Online relationships: empathy

While our online conversations can enrich our everyday life, sometimes these interactions leave us or our friends hurt and disappointed. Who hasn’t seen a photo or a comment of themselves online they didn’t like?

Lack of empathy, or the inability to consider another person's feelings, are commonly given reasons for why online relationships can easily sour.

In this article we consider why it might be harder to empathize with people online than it is in person.

Non-verbal cues

Conversations in person have many non-verbal cues such as body language, vocal tone and facial expressions that provide you with the context for what a person’s words really mean. Because you don’t have that same context in online conversations, imagining what the other person is feeling or how they are reacting may help you understand their point of view better and act more empathetically.

Social norms and expectations

We’re familiar with rules of etiquette and social norms that create expectations for how to act in different situations, when communicating face-to-face or on the phone. It’s worth remembering that online, these may not always be so obvious and that some people may be new to dealing with the nuances and subtleties of this type of communication.

Get your facts straight

If you’re unsure what someone is Tweeting, you could ask questions for clarity. Also, try to consider the context of the conversation, and ensure you have the whole story. 

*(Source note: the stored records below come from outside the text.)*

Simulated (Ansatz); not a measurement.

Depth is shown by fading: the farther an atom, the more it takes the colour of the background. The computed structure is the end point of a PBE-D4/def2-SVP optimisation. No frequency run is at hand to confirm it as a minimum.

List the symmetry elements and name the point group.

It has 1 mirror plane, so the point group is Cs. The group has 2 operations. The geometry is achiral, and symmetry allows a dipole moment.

If you find yourself in a situation where you think you have been misunderstood, consider how you can more clearly share your Tweet next time.


If you feel strong emotions towards a Tweet, especially anger, it can make sense to take a break before you respond in a hurtful way to somebody online. Physically separating yourself from your computer or mobile device can be a helpful way to cool off.

Setting the tone

Remember, you choose and control the tone and attitude of your own online activity. Your Tweets and posts can exemplify for how people interact with you and how they expect you to respond.